Your role
As a Sr. Software Engineer in Observability, you’ll be responsible for our metrics and log collection platform. You’ll work closely with other Infrastructure engineers to determine resource usage and requirements. You’ll also help create tooling, libraries, and documentation that enable other engineers to instrument their own projects. In addition, you’ll keep our team aware of trends in the larger observability/monitoring industry.
This position reports to our Engineering Manager, Observability Platform, and has the opportunity to be based in our Bangalore, India office.
What you’ll do
- Develop and improve instrumentation for monitoring and logging the health and availability of services.
- Develop and maintain the observability stack within Dialpad engineering.
- Define best practices and standards around making systems and services measurable and work with various teams to get those best practices applied.
- Create tools and libraries for other engineering teams to enable them to build self-monitoring capabilities.
- Create and own internal documentation used by the other engineering teams.
- Stay up-to-date with the latest trends in observability, logging, monitoring, and cloud technologies. Introduce innovative solutions and best practices to improve system observability and reliability. Experiment with new tools and practices to enhance the observability landscape.
- Collaborate with different engineering teams to integrate observability practices into their workflows.
- Participate in a rotating on-call within the larger Infrastructure Engineering division.
Skills you’ll bring
- Background in both Systems and/or Software Engineering.
- Experience in designing, automating, maintaining, and optimizing observability platforms (logging, metrics, and tracing).

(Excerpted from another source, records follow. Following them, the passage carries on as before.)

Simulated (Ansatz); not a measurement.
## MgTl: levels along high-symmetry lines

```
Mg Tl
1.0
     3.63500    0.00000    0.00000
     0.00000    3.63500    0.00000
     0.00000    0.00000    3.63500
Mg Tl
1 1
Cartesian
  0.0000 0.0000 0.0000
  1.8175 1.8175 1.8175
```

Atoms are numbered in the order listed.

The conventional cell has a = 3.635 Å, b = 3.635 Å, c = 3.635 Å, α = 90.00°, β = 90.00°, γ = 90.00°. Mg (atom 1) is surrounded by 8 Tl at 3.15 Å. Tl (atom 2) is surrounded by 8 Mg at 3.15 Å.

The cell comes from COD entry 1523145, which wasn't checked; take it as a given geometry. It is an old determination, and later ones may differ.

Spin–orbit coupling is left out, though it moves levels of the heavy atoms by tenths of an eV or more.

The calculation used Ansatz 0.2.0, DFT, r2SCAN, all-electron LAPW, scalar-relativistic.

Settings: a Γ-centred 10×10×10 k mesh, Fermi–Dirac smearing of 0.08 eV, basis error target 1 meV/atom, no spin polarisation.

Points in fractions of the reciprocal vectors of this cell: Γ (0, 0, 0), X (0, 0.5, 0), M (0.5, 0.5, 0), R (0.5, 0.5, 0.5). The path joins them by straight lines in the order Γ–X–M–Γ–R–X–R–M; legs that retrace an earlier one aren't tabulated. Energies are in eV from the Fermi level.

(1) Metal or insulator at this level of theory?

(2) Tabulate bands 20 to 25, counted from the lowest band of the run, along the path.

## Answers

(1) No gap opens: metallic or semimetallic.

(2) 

- Experience with configuration management tools such as Ansible, Terraform, etc.
- Experience with Public Cloud environments such as GCP, AWS, etc.
- Familiarity with languages such as Python, Go, Rust, etc.
Bonus skills you may have
- Previous direct experience with Grafana, Loki, Prometheus.
- Experience with Linux.
- Experience with Kubernetes (including GKE/EKS) and building containerized applications.
- Undergraduate degree in Computer Science or Engineering.